My own solution—although not everyone agrees—is that language evolved, not from animal calls, but from manual gestures. Our great-ape cousins actually possess a much better range of manual gestures than of vocal sounds, and gesture naturally to each other in the wild. It is becoming clear, moreover, that their gestures are more deliberate and conversation-like than are their vocalisations. Attempts to teach captive chimps and bonobos to speak have been spectacularly unsuccessful, but some real progress has been made toward teaching them to communicate in a simplified form of sign language, or by pointing to symbols on a specially designed keyboard. It’s not true language, but it’s much more language-like than their attempts at speech.

We saw in the previous piece that our hominin forebears stood up on two legs and waved goodbye to the apes. This freed their hands from locomotory duty and, among other advantages, would have enhanced their ability to communicate manually. From over two million years ago, too, our industrious ancestors began to make stone tools, and this may have led to mimed communication about how tools work, and how to make them. Along with the development of tools, brain size increased dramatically. These developments probably signalled the emergence of a more elaborate group structure and complex communication, culminating in language, with its complexities of grammar and capacity to generate unlimited meanings.

If the gestural theory is correct, language must have switched from a manual to a vocal point at some stage in our evolution. This probably required further adaptations, including a lowering of the larynx in the neck, and a flattening of the face and shortening of the tongue. Fossil evidence suggests that these features were absent, or at least incomplete, even in the Neanderthals, depriving them of articulate speech. Jean Auel, in her novel The Clan of the Cave Bear, tells how Ayla, a Cro-Magnon girl, is orphaned after an earthquake and adopted by Neanderthals, who are capable of only limited speech but have a highly developed sign language. I like to think she is right about this. The Neanderthals had brains as least as large as our own, but died out some 30,000 years ago. We voluble humans may have somehow talked them out of existence.

So was this the terrible secret of sapiens? My guess is that it was not superior strength, or even superior brain power, that won the day. Rather, it was the late transition from gestural language to speech. So why should this transition have been so decisive—and indeed so destructive? Clearly, the advantages of speech over gesture were not linguistic, since sign languages are as linguistically sophisticated as vocal ones. The advantages were probably practical. Speech allows communication at night, or when the line of sight is impeded. Speech requires much less energy, since it effectively piggybacks on breathing, which we do anyway. Signing, in contrast, can be exhausting—instructors in sign-language courses, I’m told, often need regular massage to cope with the sheer physical demands.

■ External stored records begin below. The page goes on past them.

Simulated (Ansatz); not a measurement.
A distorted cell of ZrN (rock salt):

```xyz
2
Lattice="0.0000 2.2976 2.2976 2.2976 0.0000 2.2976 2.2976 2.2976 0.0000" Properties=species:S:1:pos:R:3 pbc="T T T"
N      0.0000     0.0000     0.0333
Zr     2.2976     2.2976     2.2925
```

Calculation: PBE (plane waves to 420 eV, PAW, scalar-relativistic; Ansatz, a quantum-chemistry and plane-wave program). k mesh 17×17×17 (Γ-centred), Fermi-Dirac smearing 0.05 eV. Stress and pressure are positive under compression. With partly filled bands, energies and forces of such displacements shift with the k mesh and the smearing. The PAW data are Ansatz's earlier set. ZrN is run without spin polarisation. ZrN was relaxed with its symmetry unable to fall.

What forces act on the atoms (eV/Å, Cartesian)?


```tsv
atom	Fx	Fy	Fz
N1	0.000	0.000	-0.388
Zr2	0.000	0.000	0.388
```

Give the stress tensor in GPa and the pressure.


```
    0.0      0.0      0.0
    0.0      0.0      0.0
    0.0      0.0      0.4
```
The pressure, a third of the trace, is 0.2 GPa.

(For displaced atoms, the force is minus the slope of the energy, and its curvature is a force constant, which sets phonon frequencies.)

Most importantly, though, speech allowed a second freeing of the hands. The retreat of communication into the mouth is an early example of miniaturisation, allowing the hands, and indeed the rest of the body, to be put to use in other activities, such as making and using tools, or carrying possessions around as our restless forebears moved from one location to another. This may account for the extraordinary explosion of technology (including weapons), art, bodily decoration and sheer cultural diversity that characterise our species. It also allowed our talkative forebears to explain manual skills while at the same time demonstrating them, as in modern cooking shows on television. These effects were no doubt cumulative, but in the course of time the gesturing Neanderthals never stood a chance.

Our technological advances, though, may have captured our hands once again, as we tap on our laptops, point laser-emitting devices at our televisions or tweet digitally on our cellphones. Perhaps we will need to find other ways to communicate with our devices, maybe by talking to them, or even through hooking up to direct measurement of brain activity. But whatever we do, our restless hands will no doubt always find new ways to occupy themselves—and we will continue to miniaturise, so that as fast as we find new things for our hands to do, we will find ways to relieve them again.

You may think it an odd idea that language was originally based on manual gestures, but note that deaf children can acquire sign languages just as easily and naturally as the rest of us learn to speak. Deaf kids even babble in sign. At Gallaudet University in Washington, DC, the official language is American Sign Language, and students study all the usual subjects—even poetry. And of course we all—but especially the Italians—gesture with our hands as we speak. The gestural origins of language are all around us.